The Smithsonian Jazz Masterworks Orchestra - a salute to the Modern Jazz Quartet
Alan Greenblatt
The Smithsonian Jazz Masterworks Orchestra is a big band with a smooth and polished sound, but not always the kind of oomph you hope for in an improvisational outfit. Lately they've been doing a smart thing in drawing small groups from the ranks of the large band and putting on pleasant tribute concerts, as they did last Saturday at the National Museum of American History. (For several upcoming concerts in April, check out www.smithsonianjazz.org)

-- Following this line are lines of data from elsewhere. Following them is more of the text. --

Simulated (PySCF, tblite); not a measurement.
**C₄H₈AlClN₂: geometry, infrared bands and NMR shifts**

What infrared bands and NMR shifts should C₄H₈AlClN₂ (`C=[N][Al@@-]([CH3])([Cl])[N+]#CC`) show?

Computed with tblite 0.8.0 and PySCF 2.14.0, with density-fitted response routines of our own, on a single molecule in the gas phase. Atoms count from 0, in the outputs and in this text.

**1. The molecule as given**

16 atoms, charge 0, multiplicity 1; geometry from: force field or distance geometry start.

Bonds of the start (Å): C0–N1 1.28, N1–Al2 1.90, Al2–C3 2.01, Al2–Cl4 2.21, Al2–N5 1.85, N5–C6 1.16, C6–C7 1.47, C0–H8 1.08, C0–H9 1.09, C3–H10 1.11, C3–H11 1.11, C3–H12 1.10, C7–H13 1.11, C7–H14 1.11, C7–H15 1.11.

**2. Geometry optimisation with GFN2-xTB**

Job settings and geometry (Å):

Last week's concert was a salute to the Modern Jazz Quartet, the band that holds the record in jazz for longest tenure of an unchanged group of members. The four played together for something like 45 years, but three of them are dead now. They always played in Savile Row suits, lending real class to the idea of chamber jazz. The leader, pianist John Lewis, was a great aficionado of Bach and Debussy, so there was a wonderful tension between his elegant arrangements and playing and the much gutsier, blues-based performing style of vibes great Milt Jackson. Jackson often took to the road with other musicians to get his groove on, and those shows were a revelation.
Despite their popularity, you don't have the sense that the Modern Jazz Quartet is all that well remembered, so the concert played by local musicians was a wonderful reminder of how pleasant and lightly swinging their music was. Our old friend Chuck Redd does not bring a funky touch to the vibes but he is always sure and swinging. Pianist Larry Eanet, by contrast, has a chunkier sound than Lewis's. All in all, the musicians (including drummer Ken Kimmery and bassist Clarence Seay) put on an irrestible show, presenting simply such MJQ favorites as "La Ronde" and "Django" with obvious, contagious affection.
Later that same day, we went to one of the closing performances of "Copenhagen," Michael Frayn's play about the nativity of the atomic bomb, which played at the Kennedy Center's Eisenhower Theater. As you would expect from a Frayn play, it was impressively constructed and offered an unusually intelligent lesson in both history and physics. But it wasn't the most gripping drama. I don't doubt there was a father-son relationship between Niels Bohr and Werner Heisenberg, but it wasn't terribly moving on stage (although Len Cariou was delightfully smooth and paternal in his performance as Bohr). Also, for a play that turns on the whole idea of how close the Nazis came to getting the bomb, it didn't give you as great a sense of its importance as you would probably like. There's also an interesting exchange of articles and letters going on in the New York Review of Books about the accuracy or deceptively pro-Heisenberg bias of the play.
Last night, we caught a screening of "Suddenly Naked," a Canadian comedy lacking U.S. distribution, at Visions. We had a chance to chat briefly with director Anne Wheeler, who reported that she was just back from the Berlin film festival, once a home for independent films but now dominated by the likes of "A Beautiful Mind" and "Royal Tenenbaums."
Thus, in the dwindling spirit of supporting small films, I'd like to offer a strong recommendation in favor of "Last Orders," a British film based on a prize-winning novel by Graham Swift. The movie boasts excellent performances (by Michael Caine, Bob Hoskins, Helen Mirren and other Brit stalwarts), an intelligent and often funny script and relaxed, skillful direction. It approaches you as a quiet, almost larkish little picture but suckers you with its (enjoyable) emotional wallop. Worth checking out, definitely.